Possessed, you ask? You better believe it. Ever since we've had kids, and therefore bought light-up, sound-making toys, they've repeatedly shown that they light up and/or make noise at times that they shouldn't. This always--and I mean always--happens after all the girls are in bed. I'll be walking through the kitchen, and as I'm doing something completely unrelated, I'll hear a loud (and disturbing, without any context) sheep's bleat. "Is there an angry sheep in my house?" I'll ask myself. Ah, but no, it's just our fridge farm, a toy that is supposed to be touched before it makes noise. Did anyone touch it to elicit a sound that could potentially attract nocturnal predators? Of course not! Nobody was near it. Possessed!
Need more? Okay, you asked for it. My parents got all the girls a Fisher Price Laugh and Learn house, where the girls can sit on either side of a plastic house-shaped facade and open a door between them. They love crawling through the door and the music it plays with its many buttons. Oh, and when the door opens it makes a child-like, comical creaking noise. Let me stop there though--said creaking sound is only child-like and comical when you see your children sitting there playing with it. When it creaks by itself, when no one is around to open the door, it's less comical and more disturbing. Increase that by a factor of ten when it happens in the middle of the night when it's dark and I'm up to check on the girls. That Laugh and Learn house is lucky it's not yet trash and garbage.
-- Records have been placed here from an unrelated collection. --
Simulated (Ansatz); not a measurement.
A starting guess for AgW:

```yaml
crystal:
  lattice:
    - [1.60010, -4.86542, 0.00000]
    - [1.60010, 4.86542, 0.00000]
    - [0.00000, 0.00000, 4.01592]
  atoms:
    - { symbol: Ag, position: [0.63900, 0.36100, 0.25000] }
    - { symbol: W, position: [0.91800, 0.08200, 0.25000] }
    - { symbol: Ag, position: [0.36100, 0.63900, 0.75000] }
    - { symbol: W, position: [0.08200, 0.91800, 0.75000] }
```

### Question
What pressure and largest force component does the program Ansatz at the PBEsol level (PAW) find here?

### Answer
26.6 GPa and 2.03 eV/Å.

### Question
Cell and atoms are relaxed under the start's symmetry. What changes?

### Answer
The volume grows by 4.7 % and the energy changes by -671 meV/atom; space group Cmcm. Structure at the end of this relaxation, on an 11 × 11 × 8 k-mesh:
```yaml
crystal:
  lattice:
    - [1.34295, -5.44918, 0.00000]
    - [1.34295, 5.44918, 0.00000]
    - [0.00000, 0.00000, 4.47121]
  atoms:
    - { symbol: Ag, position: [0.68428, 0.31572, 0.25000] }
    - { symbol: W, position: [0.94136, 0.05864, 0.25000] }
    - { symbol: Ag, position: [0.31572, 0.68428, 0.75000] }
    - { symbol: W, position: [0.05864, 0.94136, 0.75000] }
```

Oh look, the door makes a face that looks like an evil clown. Great!
And don't even get me started on the life-like, battery-powered kitten that we got for Addie when the twins were born. First, we actually own cats (which makes a life-like toy cat kind of redundant, but Addie loved it when she saw it at the store), so hearing a cat meowing isn't all that unusual. It's only bad when it's a loud, terrible meow that's coming from a location where there can't possibly be a cat. Compound that with the fact that it's the sound a living cat makes when it's supremely pissed, so not being able to pin down the cat's location is a bit disconcerting. And did I mention that before we gave the cat to Addie we left it in our closet, and it would just randomly meow at a high volume with no rhyme or reason? I didn't want to, because it's the stuff of nightmares.
I guess that I'll continue to put up with the noise making toys so long as they entertain (and enlighten?) my children. But if anybody brings home a Good Guy doll, I'm out of here.